Amaranth is a grain crop like no other. Technically a pseudocereal, the plants are the size of corn, and have similar planting dates and space requirements. However, the seed is dramatically different: each plant produces tens of thousands of tiny seeds (we’re estimating about 6,000 per teaspoon, or 290,000 per cup) on a seedhead about 2’/60cm long and 8”/20cm wide, which is made up of many smaller branches. Seed matures unevenly, with the plant continuing to flower and produce more seed even as the first seeds mature and begin to fall off the seedhead.
In our climate, we have not been able to get amaranth to dry in the garden. It keeps growing happily along until frost kills it, at which point many seeds are still too wet to store because of their uneven maturity. Also, autumn rains, which are common here, can start to cause early-maturing seeds to sprout. Our average first frost date in the fall is September 25th. So at some arbitrary point around that date, we simply begin harvesting.
There are various ways to harvest amaranth. We are developing a favourite technique, but like all our gardening choices, it is influenced by various factors. Some people like to cut their whole amaranth plants and hang them upside-down indoors to dry; however, we are growing too much amaranth, or have too little indoor space, to do that. Some like waiting to harvest until a week after frost has killed the leaves, because they say this makes it easier to thresh. For us, whether this is important seems to depend on threshing technique, which I’ll describe in detail below. We also have a lot of other crops to harvest around the frost date, and the weather is not always favourable for harvesting! So we fit in our amaranth harvesting when we have time and reasonably good weather in late September.
We harvest amaranth by breaking the heads off the plants, leaving the stems standing (when we’re done, we cut them down to the ground with a billhook/machete to decompose through the winter).
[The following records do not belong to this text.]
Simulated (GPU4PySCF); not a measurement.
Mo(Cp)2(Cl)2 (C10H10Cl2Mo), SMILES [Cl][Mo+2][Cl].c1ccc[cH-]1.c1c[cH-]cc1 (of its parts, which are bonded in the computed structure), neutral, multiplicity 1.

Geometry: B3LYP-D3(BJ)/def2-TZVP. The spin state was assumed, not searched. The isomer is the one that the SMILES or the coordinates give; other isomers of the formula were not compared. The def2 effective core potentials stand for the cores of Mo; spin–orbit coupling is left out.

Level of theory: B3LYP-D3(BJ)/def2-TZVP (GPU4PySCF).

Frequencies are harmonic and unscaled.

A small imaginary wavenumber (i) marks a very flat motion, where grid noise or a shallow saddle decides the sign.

To get the grain off the head, we have tried several techniques:
- rubbing it by hand on a screen made of hardware cloth
- flipping a bicycle upside down, cranking the pedals, and sticking the heads into the spokes of the spinning rear wheel
- rubbing it by foot in our threshing box (the construction and use of which is described in our article on threshing and winnowing)
- rubbing it with our feet on a flat piece of plywood
- Threshing it in our treadle thresher, a spike-type thresher
The treadle thresher is the fastest method. However, it works best if you wait until after frost has killed the plants. The feet-on-plywood method is also efficient, doesn’t require waiting for frost and, most important for most growers, doesn’t require a treadle thresher! Legs are stronger than arms, and the bicycle didn’t seem to work any faster than foot threshing.
We know of someone who has had success with putting the heads on a trampoline and getting his kids to jump on it, so if you have one anyhow….
(By the way, the colour variation you see in these pictures is because they’re from two different varieties.)
We sift everything which comes off the heads through a screen of ½” hardware cloth; everything which doesn’t go through – mostly bits of seedhead, stems and leaves – is discarded. Then we repeat the process using a ¼” hardware cloth screen (the reason to do this double sifting, instead of only using the smaller screen, is that we have found that it is faster if we remove the really large stuff and re-sift, rather than catching everything with the small screen). We like to do the processing to this stage in the garden, so that we can throw all the pieces we sift out directly back onto the garden and don’t have to carry them in to the house with us. We carry enough stuff around as it is.
The seeds are now mixed with bits of flowers, hulls and leaves which are smaller than ¼”. To remove more of the chaff, we winnow it by pouring the seeds from one container to another in front of a box fan. This is easiest if your pouring container is square, so that you can get a nice even “curtain” of seeds so that everything is equally affected by the wind as you pour. The winnowing removes everything lighter than the seeds. Now we do a final scalping using an old colander, which has holes only slightly larger than the amaranth seeds. Because this is a slow process, we want to have as little stuff as possible at this point, which is why we do it after winnowing.
What remains is mostly seeds, though there will still be some flower bits mixed in. Our seeds are always quite wet still, because so many were harvested before they could dry down fully. So we spread them out in a shallow layer (no thicker than a finger-width) on a tarp or tray to dry. For the next week or so, we stir the seeds around and spread them out again each day, so that everything can dry evenly. If the weather is sunny, we move them outside for the day and bring them in for the night. When they are dry, the seeds will be hard, and they will not feel cool to the hands. We then winnow them once more, to remove the chaff which has now dried enough to be lighter than the seeds.
Properly dried amaranth can be stored in glass jars.
It can be cooked as porrige, popped like corn, or ground into flour.
Amaranth Porridge
1 ½ c. water
½ tsp. salt
1 c. amaranth
Bring water and salt to a boil. Add amaranth and stir. Return to a boil, then reduce heat to a simmer. Cook until the seeds are tender and all the water is absorbed.
Popped Amaranth
Some varieties pop more reliably than others. Our current favourite is Copperhead.
Tastes great as a snack/breakfast cereal! You can mix it with honey, ground parched corn, dried fruit, salt, and a little water to make delicious snack balls.
Get a frying pan seriously hot and pour amaranth in so it bounces and spreads into a single layer of seeds not quite touching. This works out to maybe a tablespoon at a time. I prefer to heat the pan by putting it inside our wood stove on a rack once the fire is down to coals, but you can also do it stovetop.
If the pan is hot enough, the grain will start to pop within a few seconds and slow right down in 10-20 seconds. If it’s not popping, the pan isn’t hot enough or you have the wrong variety. Pour it out fast so that it doesn’t burn, and repeat.
This is probably hard on a cast iron pan since it’s dry high heat. Maybe use one that’s already warped/round-bottomed if you have one.